Sync in spymemcached
Hi Guys,
Due to the fact that views won't update until an item has persisted to disk it is essential that we have some way of blocking until the item in a set/add has persisted to disk.
I've seen mention in various places that this sort of sync support is supposed to be coming in spymemcached. Any idea of when?
Given that the CouchDB style view stuff is currently so separate from the Membase-style cache stuff (i.e. views aren't cached and can't update from cache) it really is essential to have some way of knowing when the data you have written will be available in a view query.
To put it another way, what's the point in having a query block until a view has updated if the underlying data the view is updating from can be stale itself because there are still items waiting to be written from the cache to disk?
Thanks,
Oli.
Thanks Mike, that sounds like just the thing.
Any chance of getting hold of a preview version when the work is finished if that is before release? We are being badly affected by these view issues and currently are having to put threads to sleep for many seconds to be sure items are persisting to disk.

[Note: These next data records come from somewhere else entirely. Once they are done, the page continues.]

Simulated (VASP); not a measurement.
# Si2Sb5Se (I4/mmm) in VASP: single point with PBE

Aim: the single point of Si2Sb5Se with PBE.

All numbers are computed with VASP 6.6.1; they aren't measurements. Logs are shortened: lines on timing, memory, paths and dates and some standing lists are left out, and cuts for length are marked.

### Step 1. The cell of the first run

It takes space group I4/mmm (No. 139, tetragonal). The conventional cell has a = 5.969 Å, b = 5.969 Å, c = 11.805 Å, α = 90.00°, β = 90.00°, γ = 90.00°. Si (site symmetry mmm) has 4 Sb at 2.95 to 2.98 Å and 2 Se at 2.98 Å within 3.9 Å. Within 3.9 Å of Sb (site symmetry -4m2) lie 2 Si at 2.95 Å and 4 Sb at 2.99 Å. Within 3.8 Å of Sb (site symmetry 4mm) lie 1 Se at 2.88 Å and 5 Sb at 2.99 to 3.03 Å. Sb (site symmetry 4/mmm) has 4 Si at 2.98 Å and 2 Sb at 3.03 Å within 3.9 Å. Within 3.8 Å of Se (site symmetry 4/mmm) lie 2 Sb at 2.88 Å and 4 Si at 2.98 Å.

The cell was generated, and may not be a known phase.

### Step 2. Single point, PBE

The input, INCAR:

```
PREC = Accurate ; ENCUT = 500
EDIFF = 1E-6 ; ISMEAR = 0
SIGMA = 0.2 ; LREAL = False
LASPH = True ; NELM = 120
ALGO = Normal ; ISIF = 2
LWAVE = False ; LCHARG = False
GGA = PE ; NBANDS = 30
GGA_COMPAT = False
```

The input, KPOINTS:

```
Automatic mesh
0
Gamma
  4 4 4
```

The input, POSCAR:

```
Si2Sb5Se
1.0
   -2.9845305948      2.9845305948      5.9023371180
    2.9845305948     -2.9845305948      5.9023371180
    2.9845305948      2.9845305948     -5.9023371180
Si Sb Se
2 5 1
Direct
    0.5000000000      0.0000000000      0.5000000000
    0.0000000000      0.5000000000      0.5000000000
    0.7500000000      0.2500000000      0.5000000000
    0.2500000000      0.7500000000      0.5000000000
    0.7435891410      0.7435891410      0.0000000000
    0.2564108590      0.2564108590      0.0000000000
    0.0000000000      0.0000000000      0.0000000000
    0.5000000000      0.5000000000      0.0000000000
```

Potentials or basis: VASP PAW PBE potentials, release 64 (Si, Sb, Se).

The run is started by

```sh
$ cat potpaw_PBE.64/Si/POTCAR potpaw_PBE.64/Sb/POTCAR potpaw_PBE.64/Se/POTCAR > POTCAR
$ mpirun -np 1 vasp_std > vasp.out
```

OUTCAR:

Your best bet is to just wait for the next developer preview of Couchbase Server, otherwise you will have to build the server yourself and the code might still have some issues since you will be using a nightly build.
I also haven't done any work on Spymemcached yet to get the observe stuff added. I'll do my best to try to keep this post updated, but check back with us when we release the next Couchbase Server 2.0 build in case I forget.
We have implemented an "observe" command that will allow you to do exactly everything mentioned in you post. We just finished the server side implementation and the command is undergoing QA testing. We haven't publicly disclosed how this command will work yet since it's not quite finished though. The command is currently scheduled for completion for the release of Couchbase Server 2.0 and it is on track to be finished.
As a developer you will most likely never interact with this command. What you will likely see in Spymemcached is a new function called something like setAndPersist() which will return a Future. The call will be asynchronous by default, but calling get() on the future will cause your application thread to block until the item has been persisted to disk.